Tuesday, December 29, 2009
Christmas Butterfly Girls
Once upon a time, there were two sweet sisters... who took my heart long ago and inspire me daily. Christmas just wouldn't be right without new dolls for each of my granddaughters... so Happy Christmas to my darling girls, Iris and Stella!
These 13" butterfly dolls were made from a pattern designed by my favorite prim diva, Donna Veal of Mooonchilds Primitives. They are sewn and stuffed muslin, painted with thinned acrylics and stained with a coffee/cocoa stain, with wired cutter-quilt wings and skirts. The petticoats are cut from a vintage curtain.
Stella with her Flutterbye on Christmas Day. :)
Tuesday, December 22, 2009
Paper Doll Collage
These two collages started out as birthday cards... and morphed into gifts for my sister and her daughter, who celebrate their November birthdays just one day apart. I decided to let this project take me "along for the ride", knowing only that I wanted to use some pages and text from a box of my grandmother's writings. Once a journalist, Grandma has been gone for many years now, and I am in possession of numerous rough drafts and manuscripts of her short stories and articles from years of writing. Included in this box of treasures are several rejection letters from such prominent publications as The Saturday Evening Post and McCall's magazine!
Some of the paper is old newsprint school tablets, with her stories hand written in pencil. They've been rolled up and rubber banded for many decades, and now are practically falling apart in my hands as I unroll them and try to read the fading pencil marks on yellowing paper. I decided that since much of her writings will probably never be read by anyone, I would sacrifice a select few of the pages... either written in her own hand, or typed on her ancient manual typewriter... and create art! I wanted to bring the spirit of our Grandmother to life again, in a small way, by creating a collage that contained some of the phrases and words that she wrote long ago, no doubt with high hopes of being published.
I let her work speak to me as I skimmed through the pages... my eyes falling on a phrase or two. Sometimes just a single word would jump out at me. I tore these bits from the pages... simply because I like the effect of a torn edge, especially when dealing with vintage paper. Soon, I had a pile of phrases, and somehow, as I arranged them, a theme emerged.
I decided to create a jointed paper doll blank from card stock... and collaged the entire doll with random text, then highlighted individual words in certain spots. I used collage sheet photo images for the two doll's faces. One is the famous ArtChix "Spoil Me" girl, as many of you will instantly know. I've lost track of exactly which sheet the other came from, so my apologies for not now being able to credit it's origin.
Each of the dolls sports a skirt of pleated pattern tissue, which were a little smashed flat in the scanner, but in reality, add a nice 3-D aspect. The red and yellow piece, with red flower behind her head, was for my niece, Nicolette, who was turning twenty this year... so finding and including the phrase my grandmother had written, "scarce twenty years old", in some of her notes for a story she was writing about Rob Roy, was a stroke of luck!

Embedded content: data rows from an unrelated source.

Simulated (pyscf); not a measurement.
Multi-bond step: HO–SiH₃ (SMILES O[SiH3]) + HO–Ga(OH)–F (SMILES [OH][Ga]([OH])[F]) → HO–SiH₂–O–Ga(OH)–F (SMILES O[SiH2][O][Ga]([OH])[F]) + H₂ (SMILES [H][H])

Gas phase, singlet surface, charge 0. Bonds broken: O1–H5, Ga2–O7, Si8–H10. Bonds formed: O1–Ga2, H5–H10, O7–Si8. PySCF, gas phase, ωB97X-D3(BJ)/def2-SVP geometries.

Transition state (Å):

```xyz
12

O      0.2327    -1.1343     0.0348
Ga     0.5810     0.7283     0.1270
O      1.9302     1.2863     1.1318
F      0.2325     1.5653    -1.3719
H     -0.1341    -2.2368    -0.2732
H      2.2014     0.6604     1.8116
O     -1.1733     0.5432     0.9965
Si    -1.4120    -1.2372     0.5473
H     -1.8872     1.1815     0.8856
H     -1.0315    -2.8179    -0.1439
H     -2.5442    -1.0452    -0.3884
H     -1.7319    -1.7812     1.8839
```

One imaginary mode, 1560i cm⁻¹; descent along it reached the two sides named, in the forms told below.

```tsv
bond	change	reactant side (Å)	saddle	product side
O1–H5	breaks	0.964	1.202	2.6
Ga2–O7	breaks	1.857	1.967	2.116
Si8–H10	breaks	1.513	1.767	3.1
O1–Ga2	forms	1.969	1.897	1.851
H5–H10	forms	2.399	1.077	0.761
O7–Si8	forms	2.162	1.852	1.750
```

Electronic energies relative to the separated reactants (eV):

Both collages are 8" x 10", on foam core, with wrinkled tissue paper as background. The paper doll's limbs are brad-jointed and fully pose-able. Gel medium both adheres and preserves all the vintage papers. The back of each collage is covered with pages from my grandmother's college notebooks from when she studied Journalism at the University of Missouri in 1927. I added a wire hanger and a small paper pocket, inside of which is a short note, describing the process and origin of the papers, and the occasion for which the piece was created.